In order to provide answers to some of the most puzzling questions about climate change, the IPCC (Intergovernmental Panel for Climate Change) was formed in 1988 by a group of experts from all countries. Its mission is to study and provide neutral data on the causes and consequences of climate change.

The organization issues a report approximately every 5 years, and it is important to note the evolution of scientific certainty as to the influence of human activities on global warming - which in their last report, released in 2014, is estimated to stand at 95%.

In the wake of the organization’s first report, the first global task force was created in 1992 to tackle climate change (the United Nations Framework Convention on Climate Change, UNFCCC), which meets every year for the so-called Conference of the Parties (COP). The COP’s most relevant results since 1992 include:

  • The Kyoto Protocol, signed in Japan on December 11, 1997, while the detailed rules for its implementation were adopted in Marrakech in 2001.

  • It came into force on February 16, 2005, with Russia’s ratification, through which the Protocol met the conditions for its implementation (55 countries whose emissions represent at least 55% of the overall emissions in developed countries).

  • The first compliance period began in 2008 and ended in 2012.
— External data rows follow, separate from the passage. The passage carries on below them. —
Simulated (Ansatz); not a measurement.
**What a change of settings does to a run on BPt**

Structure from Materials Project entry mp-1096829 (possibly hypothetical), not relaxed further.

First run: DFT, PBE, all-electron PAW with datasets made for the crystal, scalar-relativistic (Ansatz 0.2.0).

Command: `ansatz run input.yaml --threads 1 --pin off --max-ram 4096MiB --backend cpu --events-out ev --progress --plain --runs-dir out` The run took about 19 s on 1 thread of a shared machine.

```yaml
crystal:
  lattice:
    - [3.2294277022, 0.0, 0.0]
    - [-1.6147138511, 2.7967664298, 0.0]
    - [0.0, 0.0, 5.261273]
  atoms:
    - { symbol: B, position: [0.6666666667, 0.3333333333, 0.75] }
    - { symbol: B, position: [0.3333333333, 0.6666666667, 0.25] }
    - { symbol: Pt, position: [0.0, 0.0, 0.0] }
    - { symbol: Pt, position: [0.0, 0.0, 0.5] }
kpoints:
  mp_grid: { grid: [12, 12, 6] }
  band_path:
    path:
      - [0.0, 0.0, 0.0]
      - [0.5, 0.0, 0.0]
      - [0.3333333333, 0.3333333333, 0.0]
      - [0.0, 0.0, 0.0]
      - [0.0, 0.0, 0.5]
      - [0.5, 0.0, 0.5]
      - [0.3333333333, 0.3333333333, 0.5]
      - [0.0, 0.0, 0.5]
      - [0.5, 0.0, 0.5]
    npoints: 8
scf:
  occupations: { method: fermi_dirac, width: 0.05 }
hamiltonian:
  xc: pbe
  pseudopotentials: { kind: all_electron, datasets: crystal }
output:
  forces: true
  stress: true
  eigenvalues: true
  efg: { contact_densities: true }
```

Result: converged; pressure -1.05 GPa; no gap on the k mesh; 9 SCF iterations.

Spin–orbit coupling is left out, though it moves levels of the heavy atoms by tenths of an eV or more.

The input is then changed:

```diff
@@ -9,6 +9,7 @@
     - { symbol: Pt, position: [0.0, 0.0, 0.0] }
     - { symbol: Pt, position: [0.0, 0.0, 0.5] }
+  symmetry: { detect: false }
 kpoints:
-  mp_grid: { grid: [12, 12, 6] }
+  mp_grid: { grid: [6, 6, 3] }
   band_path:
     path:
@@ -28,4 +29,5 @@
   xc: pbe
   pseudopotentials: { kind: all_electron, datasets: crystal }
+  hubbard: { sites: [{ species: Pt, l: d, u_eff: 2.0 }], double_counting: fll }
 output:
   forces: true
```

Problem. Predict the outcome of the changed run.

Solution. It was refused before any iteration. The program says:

  • The “Doha Amendment to the Kyoto Protocol” was adopted in Doha, Qatar, on December 8, 2012. The amendment includes new commitments for countries listed in the KP’s Annex I (developed countries) which agree to meet the targets for the second compliance period: 2013-2020. Moreover, a negotiation schedule was established for a new climate regime beyond 2020, and the groundwork was laid for the implementation of the second compliance period of the Kyoto Protocol. This process established a schedule for the adoption of a new legally binding agreement, which would come into force in 2015. The Doha schedule determined that the key elements of a negotiation text for a new agreement - to be adopted at the Paris Summit - would be available by the end of 2014.

  • 2013-2020: Second compliance period. Commitment to reduce GHG emissions by 18% (compared to 1990) by the end of 2020. The following industrialized countries have accepted the commitments: Australia, Iceland, European Union, New Zealand, Switzerland, Monaco, Norway; signatory countries in transition to a market economy include: Ukraine, Kazakhstan, Belarus and Croatia. They represent 14% of global GHG emissions.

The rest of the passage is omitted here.